From their recent track record one would think that MBA's would be getting run out of every town, hamlet and Middlesex on a rail. But no.
Writes Steve Parker at The Huffington Post.com
[Y]ou'd have thought Detroit and Washington might have learned the past few years, the Harvard MBAs in the auto executive suites wouldn't know a good car if they got run over by one.
Robert Kidder will be the new chairman of Chrysler and Al Koch will be "chief restructuring officer" at that's left of The General.
Kidder's résumé includes a stint as CEO of Duracell. He currently is a lead director at investment firm Morgan Stanley and CEO of 3Stone Advisors of Columbus, Ohio, which manages a private equity fund focused on investing in water-quality testing. Great -- Nardelli did such a wonderful job at Chrysler after his hiring by private equity fund Cerberus.
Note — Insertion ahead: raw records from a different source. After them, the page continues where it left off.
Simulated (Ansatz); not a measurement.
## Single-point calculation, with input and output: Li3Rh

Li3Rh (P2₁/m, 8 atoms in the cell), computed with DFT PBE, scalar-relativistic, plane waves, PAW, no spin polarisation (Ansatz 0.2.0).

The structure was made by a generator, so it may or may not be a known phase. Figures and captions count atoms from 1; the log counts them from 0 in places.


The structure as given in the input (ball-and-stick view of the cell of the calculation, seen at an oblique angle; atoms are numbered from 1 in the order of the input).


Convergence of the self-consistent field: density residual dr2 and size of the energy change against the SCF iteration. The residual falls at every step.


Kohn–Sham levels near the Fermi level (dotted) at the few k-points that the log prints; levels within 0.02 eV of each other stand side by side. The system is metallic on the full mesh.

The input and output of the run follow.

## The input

Koch, a managing director with AlixPartners LLP, is a veteran turnaround specialist who helped Kmart Corp. through its bankruptcy protection reorganization. He will lead the separation of the automaker's assets into a "New GM" and the remaining parts of the company that will form "Old GM." Koch will lead the management team that winds down the "Old GM" company once the automaker emerges from bankruptcy.
Another finance guy from another private equity firm.
The problem is that in this country we tend to worship the ground any moron from any of the Ivy League universities walks upon, especially Harvard. Our current president is an Ivy League product, Columbia University and Harvard law. Likewise the former resident at 1600 Pennsylvania Avenue received his "gentleman's C" from Yale then an MBA from the Harvard School of Business.
Karl Rove's observation, "I know lots of stupid people who went to Ivy League schools," meant to disparage Supreme Court nominee Sonia Sotomayor, may just be closer to the mark than we are willing to admit.